Gyoji, dokan are very difficult to practice. You must get up early in the morning. The alarm clock will always ring; machines are very exact. Our mind is not so exact. Our body changes every day. This is mujo. When you go to bed at two or three o'clock in the morning, it is very difficult to wake up the next day.

Definitely, on the great Way of Buddha and the patriarchs, the highest practice consists in not breaking dokan: to practice exactly like an unending ring, and to do so right up to the coffin-not only for one, two or three years, not only for seven years.

Between beginner's mind, decision, practice, satori, certification and nirvana, there is not the slightest gap nor the slightest lapse of time.

It is very difficult to come every morning. When we come every morning, we are not moved by our own will, nor by our own action, nor by the strength of others, but by the action of mushotoku, unconsciously, naturally, automatically.

Coming to zazen is not a requirement or order. But if you don't come to zazen, you will not be satisfied. You must not do zazen, gyoji, as if it were your obligation or as if somebody ordered you to do so. I don't order anyone to do zazen. Do as you like. If you don't come, no one will punish you. If you do zazen because of orders, someone else's action, it is imperfect.

Kant said, "We should not perform good deeds because of external constraint." The Pope said the same thing and added, "In religion, you must act by yourself." The order must come from the self.

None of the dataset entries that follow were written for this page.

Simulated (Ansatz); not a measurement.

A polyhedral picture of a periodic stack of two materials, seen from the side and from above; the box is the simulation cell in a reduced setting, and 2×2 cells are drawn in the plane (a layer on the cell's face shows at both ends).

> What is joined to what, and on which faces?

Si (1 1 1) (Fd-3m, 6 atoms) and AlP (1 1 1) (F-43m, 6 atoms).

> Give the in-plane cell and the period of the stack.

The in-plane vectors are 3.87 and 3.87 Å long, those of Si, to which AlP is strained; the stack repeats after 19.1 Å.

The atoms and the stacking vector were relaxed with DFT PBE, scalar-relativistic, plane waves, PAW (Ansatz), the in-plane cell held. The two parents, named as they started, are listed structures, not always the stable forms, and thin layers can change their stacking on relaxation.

But in true Buddhism and true Zen, we should not even be moved by our will, because sometimes we don't want to do zazen. So what do we do? Because at the same time, we want to follow Sensei. Contradictions, conflicts (katto) appear. Doing zazen under these conditions is not authentic, not mushotoku.

True mushotoku is without conflict, without contradiction, without katto-nothing. Unconsciously, naturally, automatically, you get out of bed. This is true mushotoku. This is gyoji, dokan, true purity: without stain, without bonno, mushotoku, muga (without ego). This is not about "free will", so it is different from the philosophy of Kant and Christianity.

In the Shobogenzo, Dogen wrote, "Do not practice the bad." In the same chapter, he also wrote, "In the beginning we should try to not commit bad actions. But ultimately, this effort prolongs the conflict." Last Sunday, in mondo, a woman said to me, "I want to put an end to my bonnos, but it's very difficult." That approach is useless, the mind carries along its own contradiction.

In the end, even if you want to act badly, unconsciously, naturally, automatically, you cannot. At this moment, genjo, power appears in the practice. If you practice every day, it is no longer necessary to think about practice or to want to practice. Repetition is very important. Dokan, gyoji are very important. In the beginning, conscious will and effort are necessary. But if you repeat this action of practicing everyday for two or three years, it becomes dokan, gyoji. You can practice good things, unconsciously, naturally, automatically.

Even if you want to plunge into the bad currant, mingle with bad people, even if you submit to bad situations and a harmful environment; through the power of gyoji and dokan, you cannot commit bad actions. This is a very important point. Unconsciously, naturally, automatically, in spite of bad circumstances, we cannot practice the bad.

Mushotoku, muga: this is the true Way, the Dharma; this is the authentic truth, saintliness. This is an essential point in Zen. Mushotoku doesn't exist in any other religion.